Symplectically invariant flow equations for N=2, D=4 gauged supergravity with hypermultiplets

TL;DR

This paper derives symplectically invariant flow equations for N=2, D=4 gauged supergravity with hypermultiplets, providing a unified framework for BPS and non-BPS black hole solutions and their attractor behavior.

Contribution

It introduces a symplectically covariant formulation of flow equations in gauged supergravity, extending previous work to include magnetic gaugings and non-BPS solutions.

Findings

Derived first-order flow equations from Hamilton-Jacobi formalism.

Extended flow equations to include magnetic gaugings.

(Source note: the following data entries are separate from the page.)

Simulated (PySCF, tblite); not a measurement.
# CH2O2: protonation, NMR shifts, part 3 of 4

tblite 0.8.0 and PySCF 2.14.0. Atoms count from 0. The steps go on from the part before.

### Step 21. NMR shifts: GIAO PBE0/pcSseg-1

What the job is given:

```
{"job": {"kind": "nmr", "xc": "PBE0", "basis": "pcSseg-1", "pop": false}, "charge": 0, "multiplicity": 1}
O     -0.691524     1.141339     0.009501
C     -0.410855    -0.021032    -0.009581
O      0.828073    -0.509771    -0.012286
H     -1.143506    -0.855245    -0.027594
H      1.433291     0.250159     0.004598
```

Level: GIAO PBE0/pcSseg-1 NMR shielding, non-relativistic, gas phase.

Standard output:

Obtained attractor equations for extremal black holes.

Abstract

We consider N=2 supergravity in four dimensions, coupled to an arbitrary number of vector- and hypermultiplets, where abelian isometries of the quaternionic hyperscalar target manifold are gauged. Using a static and spherically or hyperbolically symmetric ansatz for the fields, a one-dimensional effective action is derived whose variation yields all the equations of motion. By imposing a sort of Dirac charge quantization condition, one can express the complete scalar potential in terms of a superpotential and write the action as a sum of squares. This leads to first-order flow equations, that imply the second-order equations of motion. The first-order flow turns out to be driven by Hamilton's characteristic function in the Hamilton-Jacobi formalism, and contains among other contributions the superpotential of the scalars. We then include also magnetic gaugings and generalize the flow equations to a symplectically covariant form. Moreover, by rotating the charges in an appropriate way, an alternative set of non-BPS first-order equations is obtained that corresponds to a different squaring of the action. Finally, we use our results to derive the attractor equations for near-horizon geometries of extremal black holes.